UK SAF plants at risk amid tight legislative schedule: developer

25 Nov 2022

Quantum Commodity Intelligence - Delays in rolling out new biofuels legislation in the UK following the chaotic last few months of government are making investors uneasy about the progress of key sustainable aviation fuel (SAF) laws and investment decisions could be held up causing 2025 targets to be missed.

The UK government has targeted five commercial-scale SAF plants to be under construction by 2025, in order to grow domestic production as a blending mandate starting the same year and rising to 10% by 2030 is rolled out.

A project developer laid bare the reality facing investors to government officials at an industry event this week, saying SAF was now an "investment risk" as confidence waned in the ability of the government to deliver the blending mandate and other support on time.

While the government is on track per its own timetable to get the SAF blending mandate passed into law by 2024, a likely UK general election also that year meant any setbacks could see it delayed by two years or more, leaving investors in limbo, said the developer.

Without reassurances and good progress on the SAF mandate and other legislations, final investment decisions on planned UK SAF plants could be placed on hold, they added.


A second consultation on the SAF mandate is due to be launched in Q1 next year, covering the growth in targets from 2025 to 2030 and onwards, buy-out prices, a cap on SAF made via the HEFA process and a sub-target for power-to-liquid SAF.

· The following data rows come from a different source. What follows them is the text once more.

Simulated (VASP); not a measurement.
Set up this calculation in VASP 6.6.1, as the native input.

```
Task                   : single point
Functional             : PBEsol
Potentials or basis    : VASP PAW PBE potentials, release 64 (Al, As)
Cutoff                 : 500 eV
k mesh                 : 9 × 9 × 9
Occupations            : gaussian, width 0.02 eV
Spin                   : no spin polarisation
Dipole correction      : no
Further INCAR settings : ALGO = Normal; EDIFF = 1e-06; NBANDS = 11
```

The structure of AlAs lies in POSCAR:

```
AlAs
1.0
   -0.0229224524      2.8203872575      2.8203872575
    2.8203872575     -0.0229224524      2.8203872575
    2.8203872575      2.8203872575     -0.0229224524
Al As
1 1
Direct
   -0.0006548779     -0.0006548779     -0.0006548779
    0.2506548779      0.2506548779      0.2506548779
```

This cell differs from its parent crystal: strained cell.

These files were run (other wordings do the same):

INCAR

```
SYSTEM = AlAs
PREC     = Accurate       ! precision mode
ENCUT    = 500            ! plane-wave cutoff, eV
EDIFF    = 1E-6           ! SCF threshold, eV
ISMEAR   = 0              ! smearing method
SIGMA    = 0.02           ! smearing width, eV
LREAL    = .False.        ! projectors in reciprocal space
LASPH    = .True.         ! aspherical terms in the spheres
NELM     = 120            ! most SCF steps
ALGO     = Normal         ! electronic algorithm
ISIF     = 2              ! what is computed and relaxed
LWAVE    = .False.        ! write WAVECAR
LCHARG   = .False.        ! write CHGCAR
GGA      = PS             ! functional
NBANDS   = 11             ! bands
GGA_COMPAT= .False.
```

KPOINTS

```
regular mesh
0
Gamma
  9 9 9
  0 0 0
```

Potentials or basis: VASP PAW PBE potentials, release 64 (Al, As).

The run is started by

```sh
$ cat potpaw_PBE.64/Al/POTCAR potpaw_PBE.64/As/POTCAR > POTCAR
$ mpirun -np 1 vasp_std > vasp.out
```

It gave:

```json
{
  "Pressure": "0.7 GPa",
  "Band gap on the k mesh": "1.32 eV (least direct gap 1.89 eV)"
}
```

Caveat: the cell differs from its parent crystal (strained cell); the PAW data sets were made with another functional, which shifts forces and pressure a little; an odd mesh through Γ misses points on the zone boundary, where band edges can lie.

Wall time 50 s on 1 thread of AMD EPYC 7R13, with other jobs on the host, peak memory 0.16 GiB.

Draft options for blending targets presented by officials all maintained the 10% 2030 blend rate, but 2040 targets ranged between 19% and 40% and for 2050 between 35% and 95%.

The legislative process for the SAF mandate is due to take place in 2023 and 2024 according to the timetable, meaning it could brush up against a general election, delaying its passage through parliament and risking a new government wanting to make changes.

The developer's comments came in response to a presentation on progress for regulation supporting recycled carbon fuels (RCFs), which has seen its timetable slip following several changes to the government and responsible ministers in the last six months.

The industry has been vocal in general over pushing for the quick adoption of support for SAF in the UK to reach the 2025 goals, including both a blending target and additional support such as contracts for difference, price floors or fixed strike prices.